HOW I FOUND FREEDOM IN AN UNFREE WORLD
Harry Browne's Freedom Principles
-Summarized By Grandpa & F. Mann
Harry Browne, deceased, was a Libertarian and prototype PT. He was a personal friend & greatly admired by Grandpa. Here are some of Harry Browne's ideas as expressed in his book HOW I FOUND FREEDOM IN AN UNFREE WORLD:
Freedom is living your life as you want to live it.
Anyone can break free & enjoy a high degree of freedom immediately.
But some things stand in our way. These are mental attitudes that can be overcome:
Hoping to be free, many people want to “save the world.” They engage in continual social combat, joining movements, urging political action, writing letters to editors and Congressmen, and educating or persuading people. They hope that someday it will all prove to have been worthwhile.
But as the years go by, they gain no happiness and see little change. Small victories are won, but defeat sets them back. The world continues on its path to wherever it’s going. Until they die, hopeful do-gooders remain enslaved...

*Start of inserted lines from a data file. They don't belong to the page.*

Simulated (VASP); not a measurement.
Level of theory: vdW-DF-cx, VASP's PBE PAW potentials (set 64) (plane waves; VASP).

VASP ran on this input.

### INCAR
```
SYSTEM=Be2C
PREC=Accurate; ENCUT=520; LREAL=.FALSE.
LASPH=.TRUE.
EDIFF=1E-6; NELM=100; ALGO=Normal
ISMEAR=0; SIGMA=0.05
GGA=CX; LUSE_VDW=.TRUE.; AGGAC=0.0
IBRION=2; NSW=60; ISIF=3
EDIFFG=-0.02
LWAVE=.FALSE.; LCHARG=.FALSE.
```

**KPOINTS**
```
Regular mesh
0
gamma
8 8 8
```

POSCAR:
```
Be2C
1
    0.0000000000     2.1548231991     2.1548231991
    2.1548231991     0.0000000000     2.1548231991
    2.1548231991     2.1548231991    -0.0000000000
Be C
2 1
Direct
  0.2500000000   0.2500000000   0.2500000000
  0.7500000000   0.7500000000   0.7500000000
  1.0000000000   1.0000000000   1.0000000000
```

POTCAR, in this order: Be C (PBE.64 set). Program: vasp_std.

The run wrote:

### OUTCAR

Their plans, their movements, their crusades none of these things have worked. And so the un-free man continues to babble, to dream, to complain & condemn, and to remain exactly where he is.
Is there a better way to find freedom in an unfree world?
Yes!
There’s a way that depends entirely upon you choosing the P.T. path for yourself. At a stroke, you can begin to live your life as you want to live it no matter what others decide to do with their lives.
By trying to change, lead, or influence others, you’re always trying to accomplish something that is out of your control. On the other hand, you can use methods completely under your control to free yourself from a stroke.
There are two basic reasons why most people remain enslaved:
1) They’re unaware of the many options and alternatives available to them; 2) They accept without certain challenge assumptions that restrict their freedom.
2)These are the “assumptions traps.” As long as you don’t challenge these assumptions, they can keep you enslaved.
If you want to increase your freedom, Grandpa’s book, Bye Bye Big Brother, is a must-read. Harry said: “I don’t know of any other books that even come close to providing you with such powerful self-liberating information.”
Harry's brief overview:
Traps
Identity Trap #1: The belief that you should be someone other than yourself. You need to be true to yourself. Find out who you are; be yourself; do things your own way.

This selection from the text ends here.